After a long, long ordeal that isn't worth re-telling because it's a long, long, pointless story filled with sighs, Mike rang me this afternoon to announce "WE HAVE INTERNET"
I could hear his excitement through the phone. You know when you can hear a person pacing around excitedly, not knowing where to go or what to do, when you can hear a beaming smile?
That's what I could hear. Mike even confessed he'd considered biking over to my workplace in order to deliver the news in person. That's how momentous an occasion this is. Poor Miguel's been the one dealing with the phone company, the technicians, the real estate. He's been the one scrawling down reference numbers, then snapping when our case had been deemed "closed" by Optus. I have a bottle of champagne in my possession; frankly, I think it'll be popped open tomorrow.
The moment Mike told me of our connection to the world wide web however, began to giggle and screech like an insanely happy banshee upon hearing whatever makes a banshee insanely happy. I would guess that banshees also appreciate the myriad wonders of the internet. Who wouldn't?
I almost didn't want to go to the movies tonight, such was my internet-joy. Why would I do anything else when the promise of downloading things, of Reddit and pictures and interesting articles and pointless collections of gifs was so near? I'm glad I did end up hitting the cinematorium, because I am Eleven is really quite the enjoyable documentary BUT that's not to say that I didn't fidget in my seat while we got burgers afterward because I could FEEL THE POSSIBILITIES THAT LAY SO CLOSE.
Would you like to know what my immediate moves were? I suppose this says quite a lot about me, but no matter.
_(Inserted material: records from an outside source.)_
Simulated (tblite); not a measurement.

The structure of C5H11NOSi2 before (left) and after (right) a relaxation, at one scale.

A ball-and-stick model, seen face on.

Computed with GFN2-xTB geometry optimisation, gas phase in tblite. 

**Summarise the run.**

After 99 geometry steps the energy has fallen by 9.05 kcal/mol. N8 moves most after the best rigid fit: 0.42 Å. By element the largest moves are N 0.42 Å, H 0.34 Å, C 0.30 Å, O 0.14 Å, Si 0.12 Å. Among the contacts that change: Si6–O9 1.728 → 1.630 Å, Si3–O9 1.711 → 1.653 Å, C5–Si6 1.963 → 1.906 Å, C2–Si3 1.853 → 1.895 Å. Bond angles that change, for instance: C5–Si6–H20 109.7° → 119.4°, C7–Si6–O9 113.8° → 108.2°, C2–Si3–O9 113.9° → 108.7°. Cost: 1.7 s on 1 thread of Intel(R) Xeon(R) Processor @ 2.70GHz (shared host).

Firstly, I didn't even do the usual TAKE OFF CLOTHES AND PUT ON OVERSIZED TSHIRT AND TRACK PANTS maneuver I pull as soon as I walk in the door. Instead, I immediately sat down at my desk and opened Reddit. Then Facebook. Then Le Meme. Then What should we call me. Then I put on this video in the background:
YES. NEW MUSIC. NEW MUSIC TO ADD TO MY IPOD.
Then I began looking at ridiculous photos. I cruised through about four months' worth of smut and ridiculous inanity on Le Meme. For instance:
Then I went on Reddit some more.
Then I began to read all the things I wanted to read whilst at work but couldn't for fear of someone seeing what I was reading. My desk is one of those conveniently placed beasts, one that is in full view of just about everyone. It makes my day entertaining, because I have no shortage of visitors and lively distractions BUT it does mean that I've now committed to memory the different sounds of all my co-workers' footsteps. There's just something about the prospect of being caught reading The Vice Guide to Eating Pussy that isn't super attractive to me. And there's just something about being caught watching Gilbert Gottfried read 50 Shades of Grey that doesn't appeal to me either.
Seriously though, I suspect I'm way too excited about this whole internet thing than I should be. I must make sure to harness this energy into something constructive, and to steer clear of the slippery, slippery slope that starts with Reddit and ends with a weekend of poor hygiene, shitty food and about four days' worth of Tim and Eric videos on Youtube crammed into two sleepless nights.